Podcasts that tell fictional stories are also popular, and offer a way for young writers to flex some writing muscles that wouldn’t normally be used. Welcome to Night Vale has been running since 2012, and the popularity of podcasts like Homecoming has attracted the attention of television networks. Audio storytelling is different than written storytelling, so have some fun exploring the possibilities!
Do your research. Terry Gross, of Fresh Air, is known for her insightful interviews. She prides herself on the research she puts in before sitting down at the microphone. If she’s interviewing an author, she reads their book. If she’s interviewing an actor, she watches their movies. Be like Terry Gross. Scroll through your interview subject’s Instagram feed. Read their blog. Google their name. Know everything you can before the interview.
Practice and listen back. Don’t mumble, mouth breathe or smack your lips. Everyone hates listening to themselves (at least at first), but it’s the best way to break yourself of bad habits. Practice recording a few times before the interview or main recording session. Listen back. You probably aren’t aware of some of your bad habits. But don’t be too hard on yourself. As Berry tells her students, “Nobody hates the sound of your voice as much as you do.” You are your own worst critic, so make it constructive criticism!
Research is good, but planned questions are bad (sort of). If you need to take down some talking points ahead of time, that’s ok, but be flexible. If you go in with a set list of questions, looking for quotes, the interview will sound unnatural and you could miss out. If your subject casually mentions the pet skunk they had as a kid, but you have a list of questions and are focused on moving on to asking about their college plans, you’ve missed the opportunity for a great story!
Listening is important. This is one of the most valuable skills to be learned and honed through podcasting. Like any skill, it takes practice. You’ll get better the more you do it. Curiosity is a valuable trait, and you’ll probably become a more curious person in tandem with improving your interview and listening skills.
Be humble. Focus on the people in the room with you. If it’s an interview, focus all your energy on your subject. Don’t worry about asking the questions that make you sound smart. Ask the questions that will draw out great stories. If it’s an uncomfortable subject, key in to their responses and body language. You’ll learn when you need to push on or draw back. If you’re part of a panel, don’t always assume you have the best thing to say. Give your cohosts the chance to talk and listen so you’ll be ready to respond to them.
Be a little extra. You want to be yourself on the podcast, but be a slightly exaggerated version of yourself. Turn up the dial just a smidge for a more engaging final product.

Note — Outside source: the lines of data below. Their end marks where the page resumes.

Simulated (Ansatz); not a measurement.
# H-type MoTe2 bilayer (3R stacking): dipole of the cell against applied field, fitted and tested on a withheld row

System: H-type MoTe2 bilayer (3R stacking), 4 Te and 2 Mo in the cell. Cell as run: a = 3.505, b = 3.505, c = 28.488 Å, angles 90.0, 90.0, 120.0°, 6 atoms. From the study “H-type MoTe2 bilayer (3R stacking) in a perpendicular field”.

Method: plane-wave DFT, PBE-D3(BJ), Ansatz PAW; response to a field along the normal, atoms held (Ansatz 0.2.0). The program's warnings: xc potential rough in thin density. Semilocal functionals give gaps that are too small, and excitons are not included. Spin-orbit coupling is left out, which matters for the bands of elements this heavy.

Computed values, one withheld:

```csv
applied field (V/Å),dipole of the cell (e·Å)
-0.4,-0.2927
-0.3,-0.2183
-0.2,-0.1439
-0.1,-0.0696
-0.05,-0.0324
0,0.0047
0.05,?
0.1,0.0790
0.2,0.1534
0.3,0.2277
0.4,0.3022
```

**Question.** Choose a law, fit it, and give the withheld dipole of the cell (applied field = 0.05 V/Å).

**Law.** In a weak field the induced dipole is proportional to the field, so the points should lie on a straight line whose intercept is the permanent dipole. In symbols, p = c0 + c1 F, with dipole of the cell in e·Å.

Be ruthless. When I’m editing a WYPN podcast, any time I catch myself starting to zone out means I probably need to cut that segment. The golden rule for podcast length is often said to be about 45 minutes, but I believe an episode should be as long as it needs to be. However, it just so happens that 45 minutes seems to be the perfect amount of time to include all the best parts of an hour-long interview. It can be painful to cut – it can feel like you’re mutilating your baby – but the audience won’t know what they’re missing. And if you leave in audio that isn’t absolutely riveting, they’re not going to listen to the end.
Have some fun. If you are able to edit your recordings, you can throw in some intro music. As your skills increase, you’ll be able to soundscape the podcast. These are great to listen to, but take a lot of hours to create. There are hundreds, if not thousands, of videos online you can use to learn the necessary skills. As you get better, you’ll be able to fake the ambience we mentioned above. If you did an interview about the homecoming parade in a quiet room, you can attend the parade itself and record the marching band as it goes by. You can then lay the sound of the marching band under your interview to add to your podcast!
If you don’t have the ability to edit your podcast, don’t fret! Just make sure you’re really focused while recording. Listen and respond appropriately. Don’t let the conversation get overly sidetracked or off-topic, although not all tangents are bad. They can be fun, as well as revealing new and unexpected information about the interview subject.
Once your podcast is ready, it’s time to publish! You’ll need somewhere to host your podcast. WYPN uses Libsyn. Podbean is a popular choice, as is Soundcloud. These sites can host and distribute your podcast to listening platforms like iTunes and Spotify. Some apps and playing sites require approval – notably, Apple’s podcast platforms – so allow for plenty of time when you release your first episode.
Don’t be shy. You want people to listen, so promote! Let people know you have a podcast on social media, school announcements or in the school newspaper. This is where having a set target audience will really benefit you. If your audience is parents of students at your school, find their Facebook group. If you’re targeting graduating seniors, hang fliers near the senior lockers.
Be open to feedback. Listen to what people are saying and read the comments. Take suggestions under consideration, but don’t give any credence if people decide to be mean. Just like anywhere on the internet, sometimes anonymity draws out the ugliness in people. They also tend to be especially critical of women and girls’ voices – so much so that This American Life did a segment on it. When that happens, brush it off and block them if you can.
The best way to grow your audience is to continually publish great content. Let people know it’s there, but creating something they want to listen to will ensure they come back for future episodes and tell their friends about it.
If you have any questions about starting your own podcast, feel free to reach out to me at firstname.lastname@example.org. I also recommend listening to podcasts. Every example cited above is a good choice. There are some great yearbook podcasts available now. Of course, we recommend the three WYPN podcasts. The Yearbook Whys by journalism educator Mike Simons is also a good listen.
Ultimately, just remember these three important podcasting truths:
- You’ll get better with practice.
- It doesn’t need to cost money.
- You are your own worst critic.
Whether you’re starting your own podcast or getting your students started, good luck with your podcast journey and welcome to the club!